This means the fault can be a 50/50 split between the injured party and the person who caused the injuries and still allow for damages to be awarded. However, if the jury determines the injured party was 51% responsible for their injuries or more, then no damages may be recovered.

Applicable Law: 10 Del. C. § 8132

Back To Top

District of Columbia

For most personal injury claims, Washington, D.C. uses pure contributory negligence. As a result, an injured party cannot recover any damages if they contributed to their injuries in any way.

As of 2016, the District of Columbia started using the 51% rule of modified comparative fault for injury claims brought by pedestrians and bicyclists as well as tricycles, non-motorized scooters, skateboards, Segways, or other transportation that are “non-powered.”

Applicable Law: Wingfield v. People’s Drug Store, 379 A.2d 685 (D.C. 1994). Motor Vehicle Collision Recovery Act of 2016

Back To Top

Florida

Florida uses pure comparative negligence for personal injury cases. This means the injured party is not barred from recovering damages if they share some of the fault for their injuries. The court reduces the amount of economic and non-economic damages the injured party can receive in proportion to their degree of fault.

In cases where an injured party is bringing a lawsuit against multiple defendants, the court determines the percentage of fault for each party including the injured party themselves.

Additionally, Florida allows the defendant in a personal injury claim to show that nonparty, or a person not involved in the lawsuit, is at fault for part of all of the injuries. The defendant must identify or describe the nonparty by filing a motion or responding to the initial pleading filed by the injured party before the trial begins.

Applicable Law: F.S.A. § 768.81(2)

Back To Top

Georgia

Georgia uses modified comparative negligence, specifically the 50% rule. This means if you file a personal injury lawsuit, the person you are suing can raise a defense to prove you were also at fault for your injuries. If the court determines you were 50% or more at fault, then you cannot recover any damages. But if the court determines you were less than 50% at fault, then you can still be compensated but your damages are reduced in proportion to your percentage of fault.

Applicable Law: O.C.G.A. § 51-111-7 and § 51-12-33

Back To Top

Hawaii

Hawaii abides by the 51% rule of modified comparative negligence. When bringing a claim for physical injuries, property damage, or wrongful death, the jury hears the case and determines the percentage of fault for all parties.

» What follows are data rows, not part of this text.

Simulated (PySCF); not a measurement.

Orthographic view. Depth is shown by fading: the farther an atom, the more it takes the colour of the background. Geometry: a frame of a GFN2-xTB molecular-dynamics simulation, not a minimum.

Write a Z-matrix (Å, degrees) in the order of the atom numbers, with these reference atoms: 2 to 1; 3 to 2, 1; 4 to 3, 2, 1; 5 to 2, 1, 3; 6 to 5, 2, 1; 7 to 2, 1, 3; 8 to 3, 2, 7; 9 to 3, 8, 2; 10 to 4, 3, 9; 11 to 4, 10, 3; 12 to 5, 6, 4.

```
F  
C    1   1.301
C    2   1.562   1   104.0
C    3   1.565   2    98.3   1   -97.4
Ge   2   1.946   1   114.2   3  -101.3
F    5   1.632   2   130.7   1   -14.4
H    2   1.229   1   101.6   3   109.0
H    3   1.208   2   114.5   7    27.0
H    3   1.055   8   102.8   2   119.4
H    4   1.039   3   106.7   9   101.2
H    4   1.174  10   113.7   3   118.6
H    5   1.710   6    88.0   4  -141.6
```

Even if there is a 50/50 split of fault between the injured party and the defendant, the injured party can still receive damages for their injuries. The court reduces the damages the injured party may be awarded based on their percentage of fault.

But if the injured party is found 51% or more responsible for their damages, the court does not award any damages.

Applicable Law: Haw. Rev. Stat. § 663-31

Back To Top

Idaho

Modified comparative negligence, commonly referred to as the 50% rule, is applied to Idaho personal injury cases involving physical injuries, damage to property, or wrongful death due to negligence or gross negligence. If the court determines the injured party is 50% or more responsible, there is a complete bar to recovery.

But the injured party may recover damages so long as the court determines they are 49% or less at fault for their injuries. The amount of damages the court can award are reduced in proportion to the injured party’s degree of fault.

Applicable Law: Idaho Code § 6-801

Back To Top

Illinois

Like a majority of states, Illinois uses the 51% rule of modified comparative negligence. This means an injured party cannot receive any monetary damages if the jury determines they are 51% or more at fault for causing the injuries. But if the injured party is 50% responsible or less for their injuries, the court may award damages reduced in proportion to their percentage of fault.

Applicable Law: 735 I.L.C.S. § 5/2-1116

Back To Top

Indiana

Indiana law uses modified comparative negligence and follows the 51% rule for personal injury cases. An injured party that is found 51% or more at fault for their injuries cannot receive any compensation for their damages.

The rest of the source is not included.